HTC stock crashed overnight and trading in its shares was halted after it declared a staggering 48% decline in revenue to NT$33.0 billion (about US$100 million) for Q2 2015.
This feels like a surprise: We’re in the middle of the greatest bull market for smartphones ever, and HTC makes a really nice high-end Android called the HTC One M9, which has gotten across-the-board good reviews.
But HTC can’t sell phones!
Weirdly, Samsung has the exact same problem.
The Galaxy S6 (and S6Edge) and its upcoming Note 5 look like some of the best phones ever made. Yet its Q2 results looked like this: Sales dropped 7% from 52.35 trillion won in Q2 2014 to 48.54 trillion won today.

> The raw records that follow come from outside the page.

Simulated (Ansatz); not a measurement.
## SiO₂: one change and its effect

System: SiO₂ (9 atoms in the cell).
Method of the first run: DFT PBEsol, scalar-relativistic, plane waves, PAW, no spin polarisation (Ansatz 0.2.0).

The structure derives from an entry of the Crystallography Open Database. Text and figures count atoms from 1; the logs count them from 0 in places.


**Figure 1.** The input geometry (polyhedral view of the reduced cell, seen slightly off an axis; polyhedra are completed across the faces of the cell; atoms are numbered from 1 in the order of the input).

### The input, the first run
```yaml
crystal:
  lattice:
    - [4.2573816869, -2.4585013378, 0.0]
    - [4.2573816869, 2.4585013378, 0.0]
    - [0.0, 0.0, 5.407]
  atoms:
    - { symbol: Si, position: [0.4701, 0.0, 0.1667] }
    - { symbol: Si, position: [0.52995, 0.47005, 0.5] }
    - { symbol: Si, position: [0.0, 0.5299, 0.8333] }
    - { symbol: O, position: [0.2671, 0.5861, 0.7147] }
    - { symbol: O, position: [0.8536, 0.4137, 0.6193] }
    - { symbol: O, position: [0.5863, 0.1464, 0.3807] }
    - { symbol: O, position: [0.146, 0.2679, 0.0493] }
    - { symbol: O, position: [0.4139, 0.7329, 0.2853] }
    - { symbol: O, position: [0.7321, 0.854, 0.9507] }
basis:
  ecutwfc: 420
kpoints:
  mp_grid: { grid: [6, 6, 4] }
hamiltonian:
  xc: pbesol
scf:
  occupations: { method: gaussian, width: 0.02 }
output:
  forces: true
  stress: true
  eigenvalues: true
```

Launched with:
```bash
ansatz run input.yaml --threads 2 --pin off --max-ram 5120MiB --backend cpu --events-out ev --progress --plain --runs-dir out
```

Part of the problem is that a lot of customers were simply waiting for Apple to make a big-size phone, the iPhone 6. Once that came out last September, it sucked a lot of buyers out of the Android market.
But that is not the whole problem. The Android market is still growing overall, and in some countries faster than iPhone. In the US, Spain and France, Android added several points of market share while iPhone declined despite the iPhone 6 launch.
So again, what the hell is wrong with Android?
Android represented by number of different devices
That is a ridiculous number of different Android devices. (Apple, by comparison, has about four different iPhones for sale at any one time.) Nobody needs that level of choice. If you go to OpenSignal, the site that published this chart, you’ll find it is interactive. Wave your mouse over the little squares and it will tell you which device each square represents. Samsung has about half the market here by SKU, but some of these units are bonkers. What is the Samsung SM-T211? Nobody knows. But you can buy one if you prefer it over the Samsung Galaxy Grand 2 SM-G7105, another Android no one cares about. HTC has the same problem — it is selling dozens of brands instead of concentrating on just a few that are really good.
Here’s the same data but ranked by size of device:
Android represented by difference in size of devices
Again, the Android makers seem to think that the best way to succeed is just to make as many different types of slightly incrementally different devices as possible and hope for the best.
Meanwhile, Apple makes one device at a time (or two if you count the iPhone 6 and iPhone 6 Plus separately). And there’s no confusion about how good they are.
So one way to interpret Samsung and HTC’s fortunes is to say that there is an obvious level of over-capacity in the Android business and it is time to see some consolidation. Some of these companies need to die. About 90% of all their brands need to be killed. Android companies need to concentrate on making one or two really excellent phones and tablets and let the devil take the hindmost.
Because the current strategy ‚ throwing crap at the wall and seeing what sticks — is obviously failing.